By Chuck Maggi, Contributing Writer
A laser guided alignment procedure is anything but in alignment, and the optical boys are starting to sweat.
Many years ago I worked as a lead engineer for a large aircraft simulator company. We designed flight simulators for every aircraft known to man including many with motion platforms. These motion platforms included the real cockpit of the aircraft along with visual simulations of the outside environment. These somewhat large simulators were assembled and debugged in a large high bay area at the company headquarters. There were many motion cockpits on the floor with full visual display capability at all times. Times were good and everyone enjoyed the exciting work - especially since you could fly the fruits of your own labor. What a thrill to fly your own 747 with full visual and motion simulation.
We won a contract to produce the visual simulation of a large spacecraft experiment. The award was good news for us until we heard that we had to produce the entire system in 10 months. The job entailed simulation of the controls and the visual response to the astronauts. To accomplish this feat, large optical benches were required to house the optics and the servos needed to perform all of the effects of the controls for these onboard experiments.

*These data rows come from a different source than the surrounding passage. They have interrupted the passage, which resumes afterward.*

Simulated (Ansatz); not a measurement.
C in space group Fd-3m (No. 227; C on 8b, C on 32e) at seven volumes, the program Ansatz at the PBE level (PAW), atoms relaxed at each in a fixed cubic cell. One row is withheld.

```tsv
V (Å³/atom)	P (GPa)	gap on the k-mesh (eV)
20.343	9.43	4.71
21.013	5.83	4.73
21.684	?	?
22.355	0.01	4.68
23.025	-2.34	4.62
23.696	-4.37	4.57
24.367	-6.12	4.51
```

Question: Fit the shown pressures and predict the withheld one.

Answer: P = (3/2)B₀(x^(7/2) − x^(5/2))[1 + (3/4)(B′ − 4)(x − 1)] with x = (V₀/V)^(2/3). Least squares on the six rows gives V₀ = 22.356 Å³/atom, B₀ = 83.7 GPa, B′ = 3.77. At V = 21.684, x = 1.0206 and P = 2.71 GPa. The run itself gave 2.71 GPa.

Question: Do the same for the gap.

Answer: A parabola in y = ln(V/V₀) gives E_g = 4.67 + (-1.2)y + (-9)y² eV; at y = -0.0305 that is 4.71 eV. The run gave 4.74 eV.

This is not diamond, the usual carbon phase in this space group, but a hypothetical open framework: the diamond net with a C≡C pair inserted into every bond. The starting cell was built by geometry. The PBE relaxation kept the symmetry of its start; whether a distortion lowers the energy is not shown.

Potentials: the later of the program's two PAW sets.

We needed extreme stability for the optical benches that would house many lens assemblies. So we purchased several large granite benches, 10 inches thick by 2 feet wide and 5 to 8 feet long from a tombstone manufacturer. There were 6 such benches needed to simulate the 6 experiments on board. I never thought about the weight of each bench but it must have been great. These “tombstones” were held up by a gantry of reinforced steel legs. We figured that absolutely nothing could move the optics if we used these monsters. Little did we know, we were about to be proved wrong.
The time was short for delivery of the entire system so the optical boys began their laser guided alignment procedure. They would start in the middle of a bench with the optical assemblies and work their way towards the ends. Every evening they would go home admiring the good work that they accomplished for the day. Every morning they would come in and find that their alignment was totally out of whack. This went on for many days with ever increasing frustration. They thought that they had a problem and never raised the issue to me until several days later.
The issue was presented to the entire design team and the analysis began on temperature coefficients of every part of the optical bench - including the granite. Every conceivable idea was presented and analyzed to excruciating detail. After several days of analysis with no solutions in hand, I had decided that something beyond our imagination must be happening. So I requested that a night guard position himself inside one of the cockpits of an adjacent simulator for the entire night - watching our area for any suspicious activity. The next morning I had the problem solved.
The night guard reported to me that he saw no suspicious characters and the only thing he observed was a group of men who entered the area for several hours that night and then left. After I enquired with upper management, they informed me that the quality control department was working the night shift. They were doing the graveyard shift as a courtesy so that they would not get into our way and be detrimental to our tight schedule. I then inquired with the head of that department and discovered their procedure. Every night they would enter our area to perform the required inspections of all components to ensure compliance with the contract. I then talked with the group for specifics and was told that they had to verify ALL of the hardware that was being delivered. They stated that they would remove the screws on the optical assemblies and verify that they were of the specified size, length, and type. They would then replace them neatly back where they were originally so as to not disturb our work. Of course, they would tighten them to the specified torque so no one would know they were removed.
Contributing Writer Chuck Maggi earned his BSEE from PSU in 1967. A self-proclaimed “old and tired electrical engineer,” he has worked in oil fields, aerospace, communications, consulting, spooking, and now into asphalt and viscosity in my waning years. He is now back into the exciting world of amateur radio after a 40 year hiatus as N3CRM.